Architecture compatibility check

Before profiling, verify the available device matches the kernel's target architecture:

nvidia-smi --query-gpu=name --format=csv,noheader

Many CUTLASS examples (especially those in mla/, and any using tcgen05 MMA ops) target SM100 (B200, B300 datacenter GPUs) specifically. Be aware that "Blackwell" is a marketing name spanning multiple SM versions with different instruction sets:

  • SM100 (B200, B300) — datacenter GPUs, supports tcgen05 MMA, TMEM, full cluster features
  • SM120 (GeForce RTX 5090, RTX 5080) — consumer Blackwell, uses sm_120a, does not support tcgen05 ops

A kernel using tcgen05 ops will not run on an RTX 5090 (SM120) despite both being marketed as "Blackwell". Match the GPU name to its actual SM version, not the marketing generation.

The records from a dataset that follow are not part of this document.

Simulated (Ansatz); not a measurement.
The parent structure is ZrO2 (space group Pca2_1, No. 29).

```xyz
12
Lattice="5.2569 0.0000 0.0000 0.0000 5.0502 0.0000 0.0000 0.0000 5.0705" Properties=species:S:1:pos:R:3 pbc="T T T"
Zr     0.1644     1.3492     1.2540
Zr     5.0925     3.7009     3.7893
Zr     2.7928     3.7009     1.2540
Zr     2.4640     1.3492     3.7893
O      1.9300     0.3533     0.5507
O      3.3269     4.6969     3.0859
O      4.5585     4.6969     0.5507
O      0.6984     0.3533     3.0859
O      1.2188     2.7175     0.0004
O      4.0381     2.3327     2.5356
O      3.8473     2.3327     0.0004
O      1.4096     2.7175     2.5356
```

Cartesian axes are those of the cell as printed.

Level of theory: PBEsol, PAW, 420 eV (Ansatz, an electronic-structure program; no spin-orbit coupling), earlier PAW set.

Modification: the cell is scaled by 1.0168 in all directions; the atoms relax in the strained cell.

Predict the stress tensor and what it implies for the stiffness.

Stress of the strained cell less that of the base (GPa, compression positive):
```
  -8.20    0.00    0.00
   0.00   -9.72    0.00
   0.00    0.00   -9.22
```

If the kernel's target SM version does not match the available device, skip the PROFILE step entirely — execution will either fail at compile time or produce misleading results. In that case, proceed directly to Step 5 (EXTRACT) with insights from reading the source code only, and note the architecture mismatch in any documentation.

Profiling sequence

  1. Lock GPU clocks: bash scripts/lock-gpu-clock.sh

  2. Annotation mode first:

    source .venv/bin/activate && python -m mla_var3.kernel <kernel> \
        --b=32 --s=1 --t=4096 --prof_type=annotation
    
  3. NCU deep dive if annotation reveals interesting patterns:

    source .venv/bin/activate && python -m mla_var3.kernel <kernel> \
        --b=32 --s=1 --t=4096 --prof_type=ncu
    

Focus areas

Since the goal is learning (not just benchmarking), focus on understanding how the kernel achieves its performance:

  • Pipeline efficiency: Are TMA copies fully overlapped with compute? Check for idle bubbles in the nsys timeline.
  • Warpgroup utilization: Are all warpgroups busy? Check scheduler statistics in NCU.
  • Register pressure vs occupancy tradeoff: How many registers per thread? Is low occupancy intentional?
  • SMEM usage: How much of the available SMEM budget is used? How many pipeline stages fit?
  • MMA throughput: What fraction of peak TC utilization is achieved?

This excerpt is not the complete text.